This is only one way to approach the problem.
For each source pixel in your bitmap, ray march towards the pixel that currently represents the light source. If you hit a non-transparent pixel along the way, stop marching and assign a shadow value to your source pixel. If you reach the light pixel, the source pixel is lit.
As you can probably tell, marching and testing every pixel along the way for every source pixel can get expensive, especially when adding multiple lights. Fortunately, there are things that can be done:
assign a bounding circle to your light. Before marching, test if the pixel is inside or outside of this circle radius. If it's outside, it's considered in shadow by default and there is no need to march. If it's inside, do the ray march. If the ray march yields that the pixel is lit, use a falloff function to determine how bright it is. (side note: interesting falloff functions can be derived to make your lights flicker and animate)
To avoid marching and testing every pixel, pre-compute a distance field for your static bitmap. The distance field simply stores the distance to the closest opaque pixel for every pixel. Then when marching along a ray, you look at the distance field, and are guaranteed to hit no opaque pixels by stepping that amount. (side note: you can use these distance fields for your physics too).

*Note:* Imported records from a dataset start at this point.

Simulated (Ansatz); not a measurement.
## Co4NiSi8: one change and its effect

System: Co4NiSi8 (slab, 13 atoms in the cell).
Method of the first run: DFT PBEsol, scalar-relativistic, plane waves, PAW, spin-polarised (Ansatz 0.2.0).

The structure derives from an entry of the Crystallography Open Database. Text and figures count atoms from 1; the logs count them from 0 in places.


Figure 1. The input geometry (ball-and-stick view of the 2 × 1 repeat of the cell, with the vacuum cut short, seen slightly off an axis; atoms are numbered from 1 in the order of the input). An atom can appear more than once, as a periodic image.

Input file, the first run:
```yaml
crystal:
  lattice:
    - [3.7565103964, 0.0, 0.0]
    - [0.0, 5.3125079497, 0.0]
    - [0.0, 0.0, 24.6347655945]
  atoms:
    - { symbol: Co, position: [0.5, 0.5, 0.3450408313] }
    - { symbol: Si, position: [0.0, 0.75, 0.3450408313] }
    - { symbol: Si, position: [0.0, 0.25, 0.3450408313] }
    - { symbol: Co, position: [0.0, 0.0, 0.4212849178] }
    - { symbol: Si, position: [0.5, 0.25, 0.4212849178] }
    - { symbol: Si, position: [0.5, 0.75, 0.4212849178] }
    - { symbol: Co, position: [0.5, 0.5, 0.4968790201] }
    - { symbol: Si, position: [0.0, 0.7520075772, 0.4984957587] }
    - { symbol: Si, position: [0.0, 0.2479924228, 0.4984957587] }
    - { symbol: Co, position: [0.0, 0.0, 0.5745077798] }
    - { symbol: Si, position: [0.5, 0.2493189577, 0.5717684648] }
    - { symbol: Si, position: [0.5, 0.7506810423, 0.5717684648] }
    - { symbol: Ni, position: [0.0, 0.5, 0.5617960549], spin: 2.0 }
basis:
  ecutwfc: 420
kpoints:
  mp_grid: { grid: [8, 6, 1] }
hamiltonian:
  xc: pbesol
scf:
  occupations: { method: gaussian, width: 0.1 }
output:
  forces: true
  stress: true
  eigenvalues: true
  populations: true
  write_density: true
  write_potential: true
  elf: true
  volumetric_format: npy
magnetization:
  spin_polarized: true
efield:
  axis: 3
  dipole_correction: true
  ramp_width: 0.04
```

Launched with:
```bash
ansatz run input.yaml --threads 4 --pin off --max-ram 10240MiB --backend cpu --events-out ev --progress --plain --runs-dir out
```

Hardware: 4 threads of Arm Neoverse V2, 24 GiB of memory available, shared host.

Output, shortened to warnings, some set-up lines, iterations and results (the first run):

EDIT: to answer comment about dynamic updating problem:
If you have a dynamic bitmap field, updating the distance field is a bit of a pain. I'm sure there are clever techniques for doing this out there, I'm just not versed in them. Someone else is free to comment here if they are in the know! :)
An alternative technique to accelerate your ray marching is to use an tiled hierarchy that encodes your empty space in a much more efficient way. You can precompute the hierarchy from your original level bitmap, and only need to update parts of it when you add or remove opaque pixels.
So what does the hierarchy look like? If your original data of size MxN is mip0, then:
- mip1 is M/2 x N/2 (ie. half as big as mip0 in each dimension)
- mip2 is M/4 x N/4 (ie. half as big as mip1 in each dimension)
- mip3 is M/8 x N/8 (ie. half as big as mip2 in each dimension)
- etc.
The higher mips store whether there is any opaque geometry in the lower mip level pixels.
If you wanted to update mip[k] at pixel(i,j), you'd probably do something like this:
mip[k].opaque[i][j] = mip[k-1].opaque[i*2][j*2] ||
mip[k-1].opaque[i*2+1][j*2] ||
mip[k-1].opaque[i*2][j*2+1] ||
mip[k-1].opaque[i*2+1][j*2+1];
Once you have the data structure computed, you can march your ray directly to the edge of a tile if that tile contains no opaque pixels. Your algorithm would look like this:
(extreme pseudo-code)
void StepOnce(int &x, int &y, int xDir, int yDir)
{
int k = COARSEST_MIP;
while (k > 0)
{
int x_in_mip = x >> k;
int y_in_mip = y >> k;
if (!mip[k].opaque[i_in_mip][j_in_mip])
{
// Here we can step (i,j) to the next tile for mip(k)
// (I'll leave the math as an exercise to the reader)
return; // exit since we've stepped once
}
else
{
// go to a finer level tile.
k--;
}
}
// do the math to step once.
return
}
Updating this structure is simply a matter of tracking a dirty region (ie. rectangle) for level 0 every frame. Once you've accumulated all changes, just update those pixels falling in the dirty region and update higher levels that touch that region too.
Note: if you're doing this on CPU, you may want to:
- rearrange the ordering of pixels in your bitmap data so that a tile of NxN all fall within the same cacheline. This will tend to improve your cache hit rate tremendously when ray tracing vertically.
- also, if you ray march your pixels in tile order rather than screen-width scanline order (one at a time, or 4 at a time using SSE), you will further improve your cache hit rate.